Long-time Woodbridge resident Tasso Kandris, restaurant owner Steve Ding and the Lodi Elks Lodge were given the red-carpet treatment last week when they were honored for their service.
The Woodbridge Municipal Advisory Council named Kandris the community’s Citizen of the Year, Ding was named Woodbridge Businessman of the Year, and the Elks Lodge was honored as the top nonprofit service organization.
A Woodbridge resident since 1994, Kandris and his wife Gertie have been among the community’s most active residents. Tasso Kandris has served off and on for several years with the Woodbridge MAC, which makes recommendations to San Joaquin County officials that affect Woodbridge.
Former MAC member Charles Stocker, who nominated Kandris for the award, credits him for helping improve downtown Woodbridge’s appearance, helping create a community Neighborhood Watch program, being active with the county Mental Health and Substance Abuse Board, and being active in the community, which includes monitoring activities by the Woodbridge Sanitary District.
Kandris is an immigrant from Greece who survived gunfire during World War II. He immigrated to the United States at Ellis Island in 1946 and didn’t learn English until the seventh grade.
However, he became a nuclear electrician before his retirement.
The couple became active in the community in the late 1990s, when county officials proposed widening Chestnut Street to a four-lane thoroughfare that would extend south onto Lower Sacramento Road through Lodi and Stockton.

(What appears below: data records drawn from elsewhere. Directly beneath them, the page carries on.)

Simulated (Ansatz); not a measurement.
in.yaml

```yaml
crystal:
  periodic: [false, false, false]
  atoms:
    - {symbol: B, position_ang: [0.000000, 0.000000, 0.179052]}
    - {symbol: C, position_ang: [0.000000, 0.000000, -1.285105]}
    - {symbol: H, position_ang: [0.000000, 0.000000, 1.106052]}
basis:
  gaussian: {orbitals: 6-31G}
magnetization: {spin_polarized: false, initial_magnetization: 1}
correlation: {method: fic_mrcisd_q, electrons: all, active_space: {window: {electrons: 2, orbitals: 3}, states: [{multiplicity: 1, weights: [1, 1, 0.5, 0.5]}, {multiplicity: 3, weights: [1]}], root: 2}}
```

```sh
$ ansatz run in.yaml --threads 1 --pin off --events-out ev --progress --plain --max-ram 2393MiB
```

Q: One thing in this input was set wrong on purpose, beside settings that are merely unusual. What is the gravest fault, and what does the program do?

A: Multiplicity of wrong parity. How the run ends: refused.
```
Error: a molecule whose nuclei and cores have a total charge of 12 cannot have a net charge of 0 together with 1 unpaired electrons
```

Through the MAC’s diligence, the county shelved plans to make Chestnut Street a four-way expressway, which Kandris and other Woodbridge residents feared would result in speeding cars through quiet neighborhoods and endanger students walking to and from what is now Woodbridge Elementary School.
Ding, former chief of staff for ex-Rep. Richard Pombo, owns Woodbridge Crossing, an upscale restaurant on Lower Sacramento Road.
“The sense of fellowship he’s experienced with Woodbridge restaurateurs has him looking to promote the area as a destination for diners,” Theresa Serface wrote in her nomination letter.
“He supports local school and charitable organizations,” Serface said. “He is involved in the water and agricultural development of the region.”
She cites Ding’s efforts in establishing Woodbridge’s first farmers market, organizing car shows on Lower Sacramento Road, and bringing Karl Rove, deputy of chief of staff for former President George W. Bush, for a Woodbridge visit.
Lodi Elks Lodge
It may be called the Lodi Elks Lodge, but the headquarters is on the west side of Lower Sacramento Road, south of Woodbridge Dam. The lodge was housed in Downtown Lodi in the early 1950s, but the Elks purchased the current Woodbridge building in 1958, when the Woodbridge Golf & Country Club constructed a new clubhouse, said Noel Henderson, past district grand exalted ruler.
“This nonprofit service organization has been a hidden jewel in the community,” according to Augie Ramos, who nominated the Elks.
The Elks have been involved in such projects as:
Providing free use of the lodge and lawn area for local Boy Scouts and Cub Scouts.
Allowing space for civic meetings, such as the weekly Woodbridge Municipal Advisory Council meeting.
Providing space for blood drives.
Distributing hundreds of dictionaries to local third-grade students and thousands of dollars for student scholarships in art, literature, sports, math and science.
Staffing a drug awareness booth at Neighborhood Watch’s annual Spring Fling.
Organizing the annual Memorial Day observance at Woodbridge Masonic Cemetery and cooking dinner for veterans on Memorial Day and Veterans Day.